Stéphane Tourné

liz | September 10th, 2011 | Pages | Comments Off on Stéphane Tourné

Stéphane Tourné was born in Hussein Dey, in Algeria. Love, Simplicity, Humility and Honesty were the primary values in his family.  In 1984, he graduates from the Institute of Civil Engineering in Grenoble, France. He then moves to Paris where he starts a career as a model, that will trigger his love of travel that has become obsessional.  This passion for travel will take him to India, Mexico, Dominican Republic, Thailand, Bali, South Africa, and many more destinations.

Stéphane’s interest for photography starts growing and he starts learning during all his photoshoots. He knows he will end up to the other side of the camera. He decides to fully dedicate himself to photography in the 1990s.  During the 90s and 2000s, Stéphane works for Magazines, Advertisement Agencies, and shoots artistic shots of models.

In 1999, he falls in love with Africa and decides to settle in Dakar, Senegal.

Among the celebrities he photographs in black and white: Youssou Ndour, Tiken Jah Fakoli, Jacob Desvarieux, Frank Leboeuf, Kymani Marley, Rockmond Dunbar, Marcus Miller, Stanley Clarke.  In 2006, he is commissioned by the President of Senegal to deliver a series of photograph on Senegalese arts and crafts for an exhibit at UNESCO (Paris, May 2006).

He collaborates with international magazines and NGOs. He exports his images all over the world.

FAIR TRADE (September/October 2011)

Between 2005 and 2008, Stéphane has exhibits in Senegal in Dakar and in France in Marseille, Saint Jean de Luz and Paris for an exhibit called “ Ici l’Espoir”.  This body of work was the impetus of The Loft at Liz’s “Fair Trade” exhibit.

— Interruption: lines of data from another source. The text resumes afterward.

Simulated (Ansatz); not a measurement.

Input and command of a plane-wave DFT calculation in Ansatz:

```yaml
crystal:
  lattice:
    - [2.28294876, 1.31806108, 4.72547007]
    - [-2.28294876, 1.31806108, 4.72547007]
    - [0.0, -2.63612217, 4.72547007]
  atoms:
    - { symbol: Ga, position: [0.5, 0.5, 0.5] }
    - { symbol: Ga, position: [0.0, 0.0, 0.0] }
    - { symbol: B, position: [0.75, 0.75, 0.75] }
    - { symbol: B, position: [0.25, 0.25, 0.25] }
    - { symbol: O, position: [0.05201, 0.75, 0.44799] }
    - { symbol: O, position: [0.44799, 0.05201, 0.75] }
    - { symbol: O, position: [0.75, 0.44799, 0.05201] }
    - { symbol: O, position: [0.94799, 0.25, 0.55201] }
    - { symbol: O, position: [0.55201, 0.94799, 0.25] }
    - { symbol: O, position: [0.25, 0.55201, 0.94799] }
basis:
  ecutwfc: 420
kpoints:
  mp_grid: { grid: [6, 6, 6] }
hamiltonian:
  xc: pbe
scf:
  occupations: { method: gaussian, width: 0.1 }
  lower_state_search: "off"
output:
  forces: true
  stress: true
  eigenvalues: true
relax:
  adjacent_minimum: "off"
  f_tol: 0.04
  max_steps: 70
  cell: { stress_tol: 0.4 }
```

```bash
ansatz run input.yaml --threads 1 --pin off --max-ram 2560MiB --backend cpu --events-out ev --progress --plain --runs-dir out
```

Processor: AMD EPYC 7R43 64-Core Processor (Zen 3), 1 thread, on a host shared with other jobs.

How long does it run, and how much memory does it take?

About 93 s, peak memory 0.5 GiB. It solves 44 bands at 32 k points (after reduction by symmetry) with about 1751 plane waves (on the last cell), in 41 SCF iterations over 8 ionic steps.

Tourné invites us to discover his vision of a current issue, treated in a simple and efficient manner: the Photographer presents nude bodies, sculpted and re-thought with consumption products.  This fusion between esthetic chic and real issues give a trashy sensual feel that exposes fair trade in Africa.  He also exposes pollution due to plastic in a series of photographs where he crucifies, then frees up his models with plastic.

All his shots are directed in exterior light, but as if in a studio.

His light source is the sun. He created a deep black background especially for this series so that the focus stay on the subject.  Indeed, Stéphane is not a man you can lock up: as he often says “ My studio is the biggest studio in the world: it is the world!”

In September 2008, he decides to settle in Los Angeles. There, he photographs artists like Brianna Haynes, Mao Otayek, El Compra Sacra for their album covers. Following Sergio Ponzo’s suggestion, Brianna’s producer and composer, he also directs music videos, like “Let it Slide”.  On September 25 2010, Stéphane received the Trophy for Best Fashion Photographer at the Afrika Fashion Awards.  Stéphane is the official photographer for the FESMAN (World Festival of Art Nègres). His photos of African artists at this occasion are published in the book “Made in Dakar”, by Fabrice Hervieu Wane.

ABOUT FACE: A New Perspective on Photographic Portraiture (March/April 2011)

“Here they are ! Six portraits of children gazing at me with their big eyes, certain very grave, others smiling. (2 images featured)

It’s rather me looking at them, in fact. Their colors, their centering, their grains of sand, their pebbles, like a caress I barely dare to touch them , so much so I fear to frighten away this gravity, this exquisite fragility, so delicate…

This evening, it is with a painful patience that I plunge my gaze into these children’s faces, coming from Africa, but from another divide : that of the waiting, of unkept promises, of speeches falling apart around  these young lives, of stones sucked when returning from the beach, still carrying crystalline traces on one’s shoulders, of these games that should  open up on the doors of schools but too often shut down on vagrancies  in the streets of cities, at the mercy of all kinds of exactions.

Is it because  they are veiled, as camouflaged, by the colored and scriptural traces of
Yolaine White’s paintings?

Is it because they are as fractured by the brush strokes that lacerate them with their pallid traces, their rear-writings of which no alphabet  can afford any precise transcription?

Is it because they are bathed in the opacity of the monochromes that hide their secrets, enclose them in the silences of the incommunicable?

Adorned, they are, in the halos of an evanescent light which robs them of any precise or perfect reading.

Dissolved in the infinite of a painter’s worlds, they come to us only unthreaded, undone, fractured, aureolating themselves of their own children’s powers that we’d wish never to be stolen from them.
Stephane Tourné has wanted this meeting with Yolaine White, which manifests as a fusion, an immersion of the pigments into the photographic grain, a penetration of the universe of the one, Yolaine, contemplative, meditative, into the image of the other, Stephane, who opts for silence.

On the canvas’s sibylline manuscripts , which inscribe themselves over the skins darkened by questionings, one would like to read : “Tomorrow, school, tomorrow, books, tomorrow libraries for all, everywhere, in the villages, the bush, on the beaches, in the neighborhoods, at the turn of every street, so that the smiles shall not crash onto walls of lamentations, so that these faces may light up at last on a smily future!”

For Stéphane Tourné and Yolaine White.
Sylvette Maurin.
Visual Arts Critique.
Octobre 2008, Nice, France.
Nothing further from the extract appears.